“Try to think of your whole life as a unity, rather than a series of unrelated fragments.” —Prior Bichiellina (to Michelangelo)
Outside in shimmering, early day heat, throngs of people move past the rows of scooters, wild palettes of gelatos and pizzas. A restaurant I peer into has just one table. If you follow your nose along the gracefully curvy streets, you will end up going exactly 180 degrees from the direction you think you are going, every time. Beautiful girls. I have never seen so many people kissing—every street corner and park. The barista in Caffe Fiorella pulls his first espresso of the day, singing. It is a summer morning in Florence.
I went to the Duomo museum to see their Michelangelo. Inside, there is a great hall with side balconies with creamy white marble balustrades carved deep like butter and a marble archway over the front staging area. Our own school’s great hall has none of these, it is plain. The entry archway in the Duomo museum is constructed in colorful Italian marble—ours has wood slats.
Duomo, great quattrocento cathedral of satin-polished marbles and ornate gold: indulgent ruling class greed and humble expressions of passionate faith merge here.
Michelangelo lived this conflict—most, if not all, great work arises from conflict—and his work has been an ultimate source of inspiration since it was created, 500 years ago. Down all roads from here is the Eternal City, Rome.
Can our work endure for 500 years? The King’s School in Canterbury was established back then and is still going. What do they know that Michelangelo knew? What could we do so that our school will be here in 500 years?
Almost surreptitiously, I move into the room that houses Michelangelo’s last sculpture, “The Descent,” a slightly larger than life marble Pieta, an expression of faith and pity. Nicodemas removes Jesus from the cross and is holding the lifeless body up by the armpits. Except Nicodemas, eyes retreating from the world under bony brows, cast down at Jesus workmanlike, just doing his job, has the face of the artist himself. There he is, Michelangelo, in his own last sculpture, with that crushed and flattened nose from when, in his youth, a fellow apprentice plowed a fist into his face from the anger of jealousy.

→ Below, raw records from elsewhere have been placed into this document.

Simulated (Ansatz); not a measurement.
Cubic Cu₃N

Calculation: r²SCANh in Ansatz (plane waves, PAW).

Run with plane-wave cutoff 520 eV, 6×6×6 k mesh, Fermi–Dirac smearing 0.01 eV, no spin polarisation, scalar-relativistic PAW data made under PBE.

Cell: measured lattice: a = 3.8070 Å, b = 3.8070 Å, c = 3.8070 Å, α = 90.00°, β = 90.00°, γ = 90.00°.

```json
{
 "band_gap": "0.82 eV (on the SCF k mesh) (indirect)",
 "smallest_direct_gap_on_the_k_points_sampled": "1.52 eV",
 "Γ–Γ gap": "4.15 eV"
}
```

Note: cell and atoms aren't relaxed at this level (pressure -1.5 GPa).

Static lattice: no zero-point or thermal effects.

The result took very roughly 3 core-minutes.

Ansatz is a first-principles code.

He had lived a long, long life, that was so many years ago, and now that wide nose just looks easy to peer down knowingly, not damaged or even imperfect. It is not a Roman nose, it is an artist nose.
Before Michelangelo, there were craftsmen and entertainers and artisans, and warriors, and admittedly, there was Masaccio, but Michelangelo was the first 100% artist. I think they should have made a saint out of him because he obviously had miraculous access to divine and eternal human passion. He even slept in his clothes and I’m pretty sure God does that, too.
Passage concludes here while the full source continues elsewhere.